I recently installed ubuntu as my daily driver. Even crazier, I’m proud to say I got KVM working with GPU passthrough.

However I’m still a KVM noob, and would like to squeeze out as much performance as possible. I doubt I’ll have true bare-metal speeds. But I’d still like to know what I can do to improve performance of the vm.

Any advice is appreciated.

  • Titanae



post your current kvm config xml if you can;

and we can go from there. (also how familiar you are with nix?)


Not very familiar. Though I’m willing to break anything if it means I get to learn what’s up.

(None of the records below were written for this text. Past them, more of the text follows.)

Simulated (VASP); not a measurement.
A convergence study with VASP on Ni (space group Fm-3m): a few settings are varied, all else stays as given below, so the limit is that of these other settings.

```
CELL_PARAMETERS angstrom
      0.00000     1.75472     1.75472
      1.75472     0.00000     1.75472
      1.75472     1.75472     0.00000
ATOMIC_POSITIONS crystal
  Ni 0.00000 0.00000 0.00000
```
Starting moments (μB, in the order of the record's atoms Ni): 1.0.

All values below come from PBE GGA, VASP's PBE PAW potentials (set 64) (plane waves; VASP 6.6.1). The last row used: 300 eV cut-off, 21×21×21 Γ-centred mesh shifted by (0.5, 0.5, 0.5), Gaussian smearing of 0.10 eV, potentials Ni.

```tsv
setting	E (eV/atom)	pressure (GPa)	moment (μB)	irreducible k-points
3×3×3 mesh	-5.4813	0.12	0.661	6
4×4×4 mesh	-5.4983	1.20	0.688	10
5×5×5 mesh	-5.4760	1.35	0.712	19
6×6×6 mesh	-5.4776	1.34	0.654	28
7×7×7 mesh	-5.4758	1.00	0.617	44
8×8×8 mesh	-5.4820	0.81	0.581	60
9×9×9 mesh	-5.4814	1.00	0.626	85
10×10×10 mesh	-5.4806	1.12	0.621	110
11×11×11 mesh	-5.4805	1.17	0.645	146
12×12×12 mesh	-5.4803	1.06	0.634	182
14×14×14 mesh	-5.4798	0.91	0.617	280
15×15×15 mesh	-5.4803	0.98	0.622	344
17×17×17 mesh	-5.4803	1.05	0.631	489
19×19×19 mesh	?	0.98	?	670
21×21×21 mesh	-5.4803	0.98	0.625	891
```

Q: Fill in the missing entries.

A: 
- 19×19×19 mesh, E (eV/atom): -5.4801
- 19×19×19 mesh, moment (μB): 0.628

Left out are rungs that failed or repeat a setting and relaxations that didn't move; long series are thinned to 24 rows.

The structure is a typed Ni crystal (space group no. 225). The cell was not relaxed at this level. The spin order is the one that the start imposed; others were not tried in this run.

I’ve also attached a pastebin of my current configuration. If you have time I would appreciate any advice on improving my system.

Two weird things I noticed:

  1. Running ‘wmic cpu get caption’ + cpuz I noticed my VM only recognizes 1 cpu core. I’m curious to know why that is.
  2. Since I managed to get GPU passthrough running, the display driver automatically defaults to GTX 1070. Not sure if it’s reading the device from the PCI bus or if this is a bug that I’m not aware of.


I would definitely recommend CPU pinning. @tkoham posted the Arch Wiki link to that. If you want an example or two just ask. This will help the VM a great deal.

You didn’t post specs, so I assume you aren’t having the dreaded Code 43 problem with Nvidia. If you were I’d suggest removing anything 'hyperv" related in the xml, and enabling the ‘hidden state.’ Again, just ask for an example. Probably wouldn’t help (or hurt) if you are passing through an AMD GPU, though.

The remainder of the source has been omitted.